Faithful Executioner: Life and Death, Honor and Shame in the Turbulent Sixteenth Century. I read a Kindle sample and found its subject matter interesting, but the actual treatment of it seemed convoluted and overly materialist, and on top of that the full book is quite expensive. I'd rather just read Frantz Schmidt's diary directly, if I could get a reasonably readable edition of it. All I find is direct scans of 19th century versions in fonts that are cute in their antiquated way, but to be quite honest I'm habituated to more accessible typography.
That has been on my reading list for several years now, but I’ve never gotten around to picking it up. Would you still recommend it despite your somewhat tepid review?
As said, I've only read a sample, which probably amounts to the first twenty or so pages. The subject matter is very interesting, but the style in which the book is written annoyed me. It kept spiralling around key information without revealing it directly, semingly trying to build up tension. And I just don't need that in an educational book. Too many wasted words and repetitions, and far too much time spent on emphasizing how alien the profession of the executioner must seem to modern readers. Then an aside into how the guilds discriminated against executioners purely because of their members' economical insecurity, and that kind of historical materialism plus armchair psychology really turned me off. I had hoped that the author would simply go over the source material and provide additional context, but instead I got a newspaper-article-level clickbait narrative and a bunch of unqualified comments that were ass-pulls from the land beyond even speculation.
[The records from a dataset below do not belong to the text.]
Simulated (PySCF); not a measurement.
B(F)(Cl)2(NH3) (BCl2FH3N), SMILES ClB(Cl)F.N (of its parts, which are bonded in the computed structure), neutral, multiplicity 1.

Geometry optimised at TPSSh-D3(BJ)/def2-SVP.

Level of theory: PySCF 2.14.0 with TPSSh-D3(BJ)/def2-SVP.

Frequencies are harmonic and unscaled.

All that said, the author clearly did a lot of research and I would have liked to read about that, but not at the price of 15€ plus all the useless bullshit he packed into his book (or at least the early pages thereof that I read). So I'll personally prefer to just read the source directly, if ever I can find a readable version of it.
If you aren't a picky reader but interested in the subject, then it's probably a perfectly servicable pop-sci book.